This Val Kilmer crime flick stumbles its way through every rookie mistake you can imagine.
There’s nothing like a slick heist flick. Too bad this movie is nothing like a slick heist flick. The first feature film by director/writer Charles Burmeister lies flat upon the autopsy table. The potentially fatal wounds are too numerous to count. The only real mystery this lukewarm potboiler can muster is trying to figure out which of the grievous flaws is the one that actually killed it.
Columbus Day (2008).
Jon (Val Kilmer) restively prowls Echo Park in Los Angeles, flitting from payphone to payphone. He and an associate recently liberated a briefcase of drugs from a dangerous crime lord, and he’s trying to arrange for a new buyer and skip town before the thug catches up to him. Unfortunately, his hapless partner’s cell phone is tapped, the police and the gangs are closing in, and he forgot it’s Columbus Day, so all of the banks are closed.
Conflict of Disinterest.
Burmeister seems to want to have it both ways with his film. It wants to be a slick, dialogue-driven, kiss kiss bang bang crime thriller, while also being a gritty and minimalist, character-driven drama. These two styles constantly pull at cross purposes, undermining each other at every turn.
Jon, as a character, begs to be viewed sympathetically. The very first scene has a distraught Kilmer chasing the original holder of the briefcase, who he seems to know. He tries repeatedly to get him to stop fleeing before reluctantly shooting him. As he moves in to finish him off, he apologizes and rationalizes it, before giving in and letting the man live. Most of Jon’s interactions go this way: Jon tries to do the hardened criminal thing, but his soft side prevents him from going through with it. It could work for the film, and Kilmer tries his best to sell it.

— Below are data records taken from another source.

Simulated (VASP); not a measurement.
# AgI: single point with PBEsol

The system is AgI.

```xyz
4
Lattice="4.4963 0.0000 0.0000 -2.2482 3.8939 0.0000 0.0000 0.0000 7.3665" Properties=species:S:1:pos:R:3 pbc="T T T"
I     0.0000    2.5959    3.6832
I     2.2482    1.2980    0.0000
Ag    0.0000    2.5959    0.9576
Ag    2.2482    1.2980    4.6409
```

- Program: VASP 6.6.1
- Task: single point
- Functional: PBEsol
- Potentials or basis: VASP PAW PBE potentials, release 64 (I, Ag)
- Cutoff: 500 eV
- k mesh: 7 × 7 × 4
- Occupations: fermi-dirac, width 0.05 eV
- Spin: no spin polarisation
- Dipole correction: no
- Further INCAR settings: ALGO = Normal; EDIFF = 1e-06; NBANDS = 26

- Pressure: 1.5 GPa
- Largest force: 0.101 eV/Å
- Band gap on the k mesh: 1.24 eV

The need for action and biting dialogue undercut this characterization, stuffing tough guy lines into Jon’s mouth. A central relationship in the film is between Jon and a young boy in the park (Bobb’e J Thompson) who is obviously lonely and trying to engage him. After watching Jon struggle to reconnect with his ex-wife, daughter, and girlfriend, it feels out of place to see him basically tell the kid to take a long walk off a short pier. All so we could get a snippet of snappy patter.
There are bits of the dialogue that are pretty good. The problem is that the script seems to be written backwards, just to get to those lines. That first bit of give-and-take between Jon and the kid have some nice flourishes and slick contours. They just don’t fit the characters, and they require some ungainly set up.
Similarly, Jon and his ex-wife (Marg Helgenberger) do get to a point where they click and feel natural…but you have to swallow some excruciating small talk to get there, and Helgenberger’s character has to about-face pretty drastically.
The rest of the crime dialogue is forced and tacky. I had to get up and walk away when Val was on the phone with his febrile accomplice. The character is one clunky line away from being “special,” when what I think was intended was just drunk. The straw that broke the camel’s back was the scene where he’s driving to extract Jon from the park and gets into a drive-by. We see him keel over in the car, shot in the chest, and then clearly says on the phone “They got me, Jon!” That line would be a can of corn in a 1930’s gangster flick, let alone a 2008 crime drama we’re supposed to take the least bit seriously.
Punch Your Weight.
Burmeister needed to take stock of his available resources. It’s not impossible to make a tense and frenetic thriller where 90% of the action happens in one location, mostly on a phone. Kilmer does a good job wearing his emotions on his brow, selling his growing desperation over the phone. They should have leaned into this aspect…cause Kilmer does not excel at the action stuff anymore.
Kilmer looks physically better in Columbus Day that he’s looked in a while, but he’s still obviously lost a step from his Heat days. The chase scene we start with was good for a chuckle, as we see the other actor visibly out-pacing Kilmer, only to have a quick cut show them closer together. He’s realistically fleeing for his life; Kilmer jogs like a guy who has belatedly realized he really should not have signed up for a 5k.
The recreation of the heist is cringe-worthy all throughout. It’s one of those instances where I would have gotten more out of it through allusions. I could have imagined a nearly botched scenario based on telling details like Jon’s buddy still having handcuffs dangling off his wrists. To see how he actually ended up like that turns it into a farce. Neither the script nor the actor had the skill to sell it visually, so it winds up being an albatross around the film’s neck whenever they go back to it.
One part of me wants to go easy on Columbus Day. It is obviously a freshman effort. Its heart is in the right place, despite not having the ability to deliver on its aspirations. I’ve certainly seen a lot worse from direct-to-video crime dramas. I’ve wrecked my ship on the rocks of wannabe Guy Ritchie-style directors convinced their heist movie is the edgiest thing ever made. Columbus Day has a few sparks, but the kindling around them are mostly all wet.
That being said, there are some positively dreadful choices made here. Some of the characters and acting are atrocious. The visuals vary between workman-like, “crime drama on TNT”, to positively ridiculous. A flashback effect in one scene starts with an obvious digital tear, and then shows Val’s face as seen through water. That kind of hokey dissolve would get laughed out of a local tourism PSA, let alone a feature film. There are several musical choices that sound like call-waiting muzak from the 1980’s. The reliance on phone booths also begs for the temporal setting of the film to be explained.
Some times Columbus Day is so anachronistically bad that I wanted to laugh. Mostly, it made me want to set sail for some other destination, where the film-making was better.